Evan Osnos, writing for The New Yorker, points out that “America’s hundred-and-four nuclear reactors handled hurricane Sandy with far less trouble than other parts of the power grid”. But he goes on to note that a higher storm surge could have caused grave trouble, just as the tsunami did in Japan. He quotes a former nuclear engineer who said that complacency “is precisely that kind of closed or narrow mindedness that allowed Fukushima to happen.” The United States has a significant number of vulnerable plants. Whereas in Japan, the history of the island is known going back well over a thousand years (a history, specifically the history of the tsunami of 869, that Fukushima’s designers chose to ignore, with tragic consequences.) In the US, records only go back a little over three centuries, so if anything, more caution should be warranted.

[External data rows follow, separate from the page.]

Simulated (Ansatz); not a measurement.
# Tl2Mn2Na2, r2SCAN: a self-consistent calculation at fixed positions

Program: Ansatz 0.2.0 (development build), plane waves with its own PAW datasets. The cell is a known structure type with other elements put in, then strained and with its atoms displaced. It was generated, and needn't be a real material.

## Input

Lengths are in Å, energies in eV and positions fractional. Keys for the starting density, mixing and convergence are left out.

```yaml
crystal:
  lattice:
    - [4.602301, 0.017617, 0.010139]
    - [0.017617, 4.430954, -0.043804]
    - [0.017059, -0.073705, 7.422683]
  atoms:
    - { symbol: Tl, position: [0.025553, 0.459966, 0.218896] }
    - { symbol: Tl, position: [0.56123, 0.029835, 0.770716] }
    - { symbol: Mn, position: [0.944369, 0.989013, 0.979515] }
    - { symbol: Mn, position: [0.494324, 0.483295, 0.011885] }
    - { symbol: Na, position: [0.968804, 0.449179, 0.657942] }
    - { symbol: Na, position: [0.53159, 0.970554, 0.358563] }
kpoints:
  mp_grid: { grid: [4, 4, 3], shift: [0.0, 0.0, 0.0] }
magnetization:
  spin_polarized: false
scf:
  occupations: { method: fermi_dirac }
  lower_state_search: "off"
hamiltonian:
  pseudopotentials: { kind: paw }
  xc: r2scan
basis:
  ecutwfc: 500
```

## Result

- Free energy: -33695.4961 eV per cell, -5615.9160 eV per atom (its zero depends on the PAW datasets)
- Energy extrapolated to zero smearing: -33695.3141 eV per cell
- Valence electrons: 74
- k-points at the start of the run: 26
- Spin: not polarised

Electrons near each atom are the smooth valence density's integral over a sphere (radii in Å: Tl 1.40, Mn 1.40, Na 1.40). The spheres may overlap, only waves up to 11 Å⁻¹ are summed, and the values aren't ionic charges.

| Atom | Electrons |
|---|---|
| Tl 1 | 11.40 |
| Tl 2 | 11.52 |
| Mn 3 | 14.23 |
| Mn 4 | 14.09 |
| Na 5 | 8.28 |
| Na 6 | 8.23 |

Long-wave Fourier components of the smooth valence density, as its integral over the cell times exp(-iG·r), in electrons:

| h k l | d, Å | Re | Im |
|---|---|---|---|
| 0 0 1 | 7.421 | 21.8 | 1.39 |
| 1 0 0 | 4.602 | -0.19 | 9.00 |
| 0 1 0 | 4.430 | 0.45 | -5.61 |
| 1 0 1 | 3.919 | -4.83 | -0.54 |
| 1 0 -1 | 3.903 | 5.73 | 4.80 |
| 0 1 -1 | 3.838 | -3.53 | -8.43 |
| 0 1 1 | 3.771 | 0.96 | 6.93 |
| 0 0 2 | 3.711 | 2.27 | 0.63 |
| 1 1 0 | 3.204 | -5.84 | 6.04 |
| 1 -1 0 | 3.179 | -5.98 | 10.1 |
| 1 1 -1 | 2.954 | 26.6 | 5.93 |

But Osnos is not advocating shutting down the industry. “the key is not to pretend that the nuclear industry is a house of cards,” he writes, “but to prevent a non-disaster from becoming a disaster.”
Unfortunately, our memory for disasters tends to be alarmingly short. Osnos points out that after a flood wreaked havoc with New York’s subways in 2007, some 30 million dollars were spent on flood protection… and that’s it. Then it was all forgotten. One can only hope that Sandy will leave a more lasting impression when it comes to disaster preparedness, especially when nuclear plants are concerned.